Do you think the U.S. and China are headed for a confrontation in terms of currency or trade policy?

I think this confrontation is already occurring although it is occurring in relative silence.  The Chinese, via their currency peg, are blatantly manipulating their currency lower.  The same can be said of the USA, however.  When a country intervenes to influence the direction of interest rates it intentionally (or perhaps even unintentionally) is having an impact on its currency.  For China this manipulation is an in-your-face and blatant purchasing of US dollars in order to maintain a favorable exchange rate and generate a stable and reliable source of economic growth.  For the USA this currency manipulation comes in a more subtle form of interest rate manipulation.

Interestingly, because China maintains this peg they are essentially adopting US monetary policy which is highly inappropriate considering the vast differences between the two economies.  This has caused severe imbalances with the Chinese economy and I believe the Chinese are now learning the result of this peg through the surging rate of inflation.  This imbalance is unlikely to last, however, I think it is unlikely that the United States will do anything to intentionally disrupt this imbalance via tariffs or other such misguided policies.  The Chinese currency peg is causing domestic problems within their borders.  In time, this imbalance will resolve itself through market forces.

Will emerging markets (EM) remain the driver of global growth, even though China and other countries are counteracting the Fed’s monetary policy?

We can only hope.  The United States is muddling through a period of economic malaise as debt de-leveraging continues to weigh on the country.  Europe is in a similar condition although their growth is more fragmented due to the single currency system.  Germany remains quite strong, however, the rest of Europe continues to struggle with low growth and high debt levels.  Because Asia suffered their own debt crisis in the late 90’s they have entered this environment far better off than other regions.  I believe Asia will continue to be the driver of growth in the coming year although there is increasing risk that China fails to contain their inflation woes and is unable to engineer a soft landing.  If this occurs all bets could be off in 2011.  China, in my opinion, is likely the single most important economic indicator heading into 2011.

How much longer do you think the secular bull market in commodities can go on?

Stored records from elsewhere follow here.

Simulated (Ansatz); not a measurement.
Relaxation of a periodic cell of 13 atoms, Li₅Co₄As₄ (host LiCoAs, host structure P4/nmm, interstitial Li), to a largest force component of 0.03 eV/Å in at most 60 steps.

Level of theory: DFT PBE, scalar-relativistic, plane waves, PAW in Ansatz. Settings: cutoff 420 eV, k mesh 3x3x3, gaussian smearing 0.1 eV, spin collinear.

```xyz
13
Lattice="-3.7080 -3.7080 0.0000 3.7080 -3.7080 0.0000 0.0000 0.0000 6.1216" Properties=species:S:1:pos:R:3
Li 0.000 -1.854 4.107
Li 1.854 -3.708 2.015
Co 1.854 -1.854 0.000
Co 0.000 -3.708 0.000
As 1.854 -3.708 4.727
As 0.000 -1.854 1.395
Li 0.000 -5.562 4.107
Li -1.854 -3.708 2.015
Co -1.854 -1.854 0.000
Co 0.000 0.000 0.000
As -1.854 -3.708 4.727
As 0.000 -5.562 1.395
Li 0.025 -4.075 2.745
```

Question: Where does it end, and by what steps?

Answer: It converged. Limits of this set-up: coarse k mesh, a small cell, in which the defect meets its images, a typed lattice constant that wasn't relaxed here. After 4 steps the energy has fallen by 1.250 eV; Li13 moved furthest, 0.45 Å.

There are several powerful trends driving the commodity bull market and none is stronger than the population boom and urbanization of the emerging world.  As the following chart (courtesy of Goldman Sachs) shows the population boom in emerging markets is just beginning as emerging market populations are expected to double by 2050:

The other powerful trend that is likely to continue driving the secular bull in commodities is the financialization of the commodity world.  Investors, speculators and average joes are increasingly looking for ways to invest in hard assets as governments engineer bailouts, recoveries and concerns over fiat paper grows.  The financial markets are helping to meet this demand with an ever increasing product line related to commodity markets and ways to invest in commodities.  Although notoriously volatile, the commodity bull market is likely to continue as these two powerful trends continue to drive demand.

Are gold and silver the new Treasuries? Are they becoming the safe haven of choice?

I have long maintained that gold would serve as a safehaven from perceived government recklessness and the perceived weakness of fiat money.  Specifically, bailouts and QE2’s perception as being inflationary as well as the EMU’s currency crisis are generating enormous fears over the stability of governments and their currencies.  This has all resulted in doubts over fiat currencies.  Although I believe the fears are misguided (QE is not inflationary and the EMU is a single currency system much like the gold standard was) we have to recognize that these trends are very real.  Perception is reality in this case.  In addition, there are attractive fundamental reasons to own previous metals. In particular, China’s voracious appetite for the yellow metal. These are powerful trends and I still maintain that gold is on a collision course with an irrational bubble.

But this does not mean gold is replacing anything as a currency.  I still believe the idea of gold ever becoming a reserve currency again will become extinct in the coming centuries.  The modern monetary system is very young and highly misunderstood.  The move away from a gold standard was an evolutionary step in the process of improving human prosperity.  Ironically, what we are seeing in Europe today, is what a single currency system like the gold standard once did to the entire world.  Although there are powerful near-term trends driving investors to believe in the price of gold and silver I do believe we are moving closer to a period when gold is no longer perceived as a reserve currency.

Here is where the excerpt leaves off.